Note: Where available, the PDF/Word icon below is provided to view the complete and fully formatted document
Disclaimer: The Parliamentary Library does not warrant or accept liability for the accuracy or usefulness of the transcripts. These are copied directly from the broadcaster's website.
Hicks conviction could be quashed under US co -

View in ParlViewView other Segments

ASHLEY HALL: In its waning months, the Bush administration has been handed a legal and political
mess involving its detention of terrorism suspects at the Guantanamo Bay prison.

The US Supreme Court has today given suspected al-Qaeda members the right to use civilian courts to
challenge their captivity.

It means some of the detainees could ask to be set free.

Critics of the court ruling have denounced it as a threat to national security.

The lawyer for the former Australian detainee David Hicks says it could mean his client's
conviction could be quashed, if the military commissions are ruled to be invalid.

Washington correspondent Kim Landers reports.

KIM LANDERS: These terrorist suspects are held on foreign soil, and they're not US citizens, but
now America's highest court has ruled they do have rights under the Constitution because they're in
US custody.

For years, the Bush administration has been hoping that keeping the alleged al-Qaeda members at the
US naval base at Guantanamo Bay in Cuba would keep them out of the US legal system.

But today, for the first time, the US Supreme Court has ruled these men can challenge their
indefinite captivity by taking their case to civilian courts.

Republican Senator Lindsey Graham is outraged.

LINDSEY GRAHAM: Al-Qaeda will be given the same rights as an American citizen, something we didn't
do for the Nazis.

KIM LANDERS: In a 5-4 ruling, the Supreme Court not only said that the detainees have rights under
the Constitution but that the Bush administration's system for classifying them as enemy combatants
is inadequate.

Commander Suzanne Lachelier represents Ramzibin al-Shibh one of the alleged September the 11th
co-conspirators, who appeared in court for the first time last week.

SUZANNE LACHELIER: I felt like I have...some of my hope is restored, and that maybe tripartite
democracy actually works. I was just elated. I really was. I had to take ten minutes out just to go
around the office and celebrate. This is one of those decisions that's going to be read by law
students for years to come.

KIM LANDERS: Do you think there are grounds for releasing your client?

SUZANNE LACHELIER: That is hard for me to say not having looked at any of the evidence at this
point. I don't even have, all I have is the results of his combative status review tribunal. I
don't have the actual evidence that they looked at in making a determination, much less the
classified evidence which is probably, would take even longer to get so I can't say one way or the
other, honestly.

KIM LANDERS: Enormous practical questions remain, like whether terrorism suspects challenging their
detention would get to see classified evidence against them or whether they could call witnesses,
including members of the US military.

There's also confusion over whether this ruling applies to those detainees like alleged September
the 11th mastermind Khalid Sheikh Mohammed, who are facing trial or just to the men who've never
been charged, but remain behind bars.

Pardiss Kebriaei is a lawyer with the Centre for Constitutional Rights.
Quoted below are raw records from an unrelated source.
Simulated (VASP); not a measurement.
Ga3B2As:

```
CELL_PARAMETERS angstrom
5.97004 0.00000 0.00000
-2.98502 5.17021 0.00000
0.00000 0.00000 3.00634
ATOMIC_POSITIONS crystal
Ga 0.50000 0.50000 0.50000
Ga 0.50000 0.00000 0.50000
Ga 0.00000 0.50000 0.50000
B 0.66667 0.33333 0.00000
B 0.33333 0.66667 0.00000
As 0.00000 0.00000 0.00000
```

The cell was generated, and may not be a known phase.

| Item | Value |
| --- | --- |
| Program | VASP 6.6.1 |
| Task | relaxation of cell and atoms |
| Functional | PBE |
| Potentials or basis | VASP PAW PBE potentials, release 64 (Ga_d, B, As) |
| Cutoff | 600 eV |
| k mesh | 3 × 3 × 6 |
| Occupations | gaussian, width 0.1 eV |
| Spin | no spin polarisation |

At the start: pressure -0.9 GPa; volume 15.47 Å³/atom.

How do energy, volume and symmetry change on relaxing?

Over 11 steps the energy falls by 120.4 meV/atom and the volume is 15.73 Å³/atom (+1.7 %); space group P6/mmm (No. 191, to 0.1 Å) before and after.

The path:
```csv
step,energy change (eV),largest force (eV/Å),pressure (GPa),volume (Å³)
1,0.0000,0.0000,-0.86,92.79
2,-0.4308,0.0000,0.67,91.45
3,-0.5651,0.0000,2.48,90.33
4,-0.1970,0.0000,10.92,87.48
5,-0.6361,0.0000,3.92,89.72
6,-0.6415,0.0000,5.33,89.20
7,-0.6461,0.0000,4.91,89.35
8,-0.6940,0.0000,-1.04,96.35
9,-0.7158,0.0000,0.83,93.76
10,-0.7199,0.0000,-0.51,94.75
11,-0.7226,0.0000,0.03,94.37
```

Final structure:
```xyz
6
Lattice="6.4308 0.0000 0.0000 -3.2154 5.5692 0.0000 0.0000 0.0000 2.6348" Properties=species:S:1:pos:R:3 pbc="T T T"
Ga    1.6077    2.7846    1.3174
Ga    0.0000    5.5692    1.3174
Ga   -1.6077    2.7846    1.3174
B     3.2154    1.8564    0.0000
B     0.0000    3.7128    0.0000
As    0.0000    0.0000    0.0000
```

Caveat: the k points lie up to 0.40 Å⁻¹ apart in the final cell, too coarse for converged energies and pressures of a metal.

She helps represent six of the Guantanamo detainees.

She says the government may be reluctant to defend some of the challenges to the detainees'
detention because the evidence they'll need to rely on has been tainted.

PARDISS KEBRIAEI: Much of the intelligence that the government has has probably been tainted in
some way or another by cohesion and torture, so I think that whatever statements or information
they have includes that kind of odd, corrupted evidence, and that the government is not going to
want to try to go, stand before a judge and actually present as a basis, a legitimate basis for
detaining people.

So I think this decision will probably result in the release, hopefully soon of a lot of the men
who the government never had any intention of charging.

KIM LANDERS: President George W Bush says he'll abide by the Supreme Court ruling, but he's also
suggesting new legislation might be needed so he can assure the American people he's doing
everything he can to protect them.

Eugene Fidell is the President of the National Institute of Military Justice.

He says there are so many complicating factors which will influence what the Bush administration
does next.

EUGENE FIDELL: This administration has shown itself to have a complete tin ear on these issues. It
is now dealing with an increasingly hostile and restive Congress. There is a presidential election
coming up. Other than that, it has a clear path.

KIM LANDERS: So in other words, this legal mess, if you like, could just end up squarely in the lap
of the next President to deal with?

EUGENE FIDELL: That is correct, and that is probably the best thing that could happen so that a new
team can take a fresh look at it and decide what the meaning of life is here.

KIM LANDERS: The military commission system has only produced one conviction -Australian David
Hicks, who took a plea deal.

The ramifications of this ruling will undoubtedly land on the desk of the next President.

Republican nominee John McCain is clearly worried:

JOHN MCCAIN: It obviously concerns me. These are unlawful combatants. They are not American
citizens, but it a decision the Supreme Court has made and now we need to move forward.

As you know, I always favoured closing of Guantanamo Bay and I still think that we ought to do
that.

KIM LANDERS: President George W. Bush and Democratic Presidential nominee Barack Obama also say
they support shutting down Guantanamo, but there's no clear consensus on where the detainees should
go.

This is Kim Landers in Washington for The World Today.